Today I was rewarded with a reminder of why I stay the course on my self-induced challenge to read each and every title on the English professorial crowd-sourced list of 1001 Books You Must Read Before You Die. I had to visit CommonwealthCatalog.org to locate a copy of a 1960 edition of Absolute Beginners from the Middlebury College library. It took me just a few couch sits to finish the book and now I wonder why such a creative expression of teenage longing and discovery is out of print.
It’s true that Colin MacInnes’ work is time-stamped; it recreates the day to day rambles of a 19 year old jazz-loving, scene-seeking guy living in a less appreciated neighborhood of London in the summer leading to the 1958 Nottingham race riots. The language - spades, poofs, coloureds - is both outdated and offensive, but the themes are unfortunately still relevant today. The protagonist is hip to the individuality and worth of all “cats”. He navigates between childhood friends in the white “Teddy” gangs and new immigrant neighbors while keeping his morality intact.
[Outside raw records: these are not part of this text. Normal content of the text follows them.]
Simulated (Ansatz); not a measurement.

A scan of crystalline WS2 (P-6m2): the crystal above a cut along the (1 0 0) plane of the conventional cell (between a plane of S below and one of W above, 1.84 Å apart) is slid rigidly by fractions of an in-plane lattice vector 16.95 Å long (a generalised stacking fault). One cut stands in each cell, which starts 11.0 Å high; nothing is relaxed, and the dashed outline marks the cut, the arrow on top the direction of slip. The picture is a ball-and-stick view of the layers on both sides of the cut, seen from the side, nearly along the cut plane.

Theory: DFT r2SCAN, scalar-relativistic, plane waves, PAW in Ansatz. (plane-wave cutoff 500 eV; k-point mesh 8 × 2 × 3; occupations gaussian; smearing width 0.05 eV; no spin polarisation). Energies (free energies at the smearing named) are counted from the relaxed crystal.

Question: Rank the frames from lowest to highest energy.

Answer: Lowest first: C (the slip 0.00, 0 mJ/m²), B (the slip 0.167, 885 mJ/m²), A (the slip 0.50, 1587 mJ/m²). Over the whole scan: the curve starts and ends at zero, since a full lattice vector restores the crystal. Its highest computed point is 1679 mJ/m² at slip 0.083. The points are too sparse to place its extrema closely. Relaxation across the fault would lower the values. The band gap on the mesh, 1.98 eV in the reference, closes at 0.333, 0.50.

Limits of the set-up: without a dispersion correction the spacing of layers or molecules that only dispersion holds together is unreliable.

This book captures the emerging role of the teenager in post-WWII society, even before the well-documented cultural changes of the 60’s. In 1958, this kid thinks the glory years of the authentic teenager are on their way out and are being replaced by “absolute beginners” and their hanger-ons. He writes
“the kids discovered that, for the first time since centuries of kingdom-come, they’d money, which hitherto had always been denied to us at the best time in life to use it, namely when you’re young and strong, also before the newspapers and the telly got hold of this teenage fable and prostituted it as conscripts seem to do to everything they touch...it had real savage splendour in the days when..our world was to be our world, the one we wanted and not standing on the doorstep of somebody else’s waiting for honey”
I’m not the first one struck by the continued relevance of this novel. David Bowie wrote original music for a 1986 film based on the book. Critics weren’t kind to the movie but David Bowie’s song Absolute Beginners was a hit. I’d say any book endorsed by an original cat like David Bowie is worth a read - if you can find it.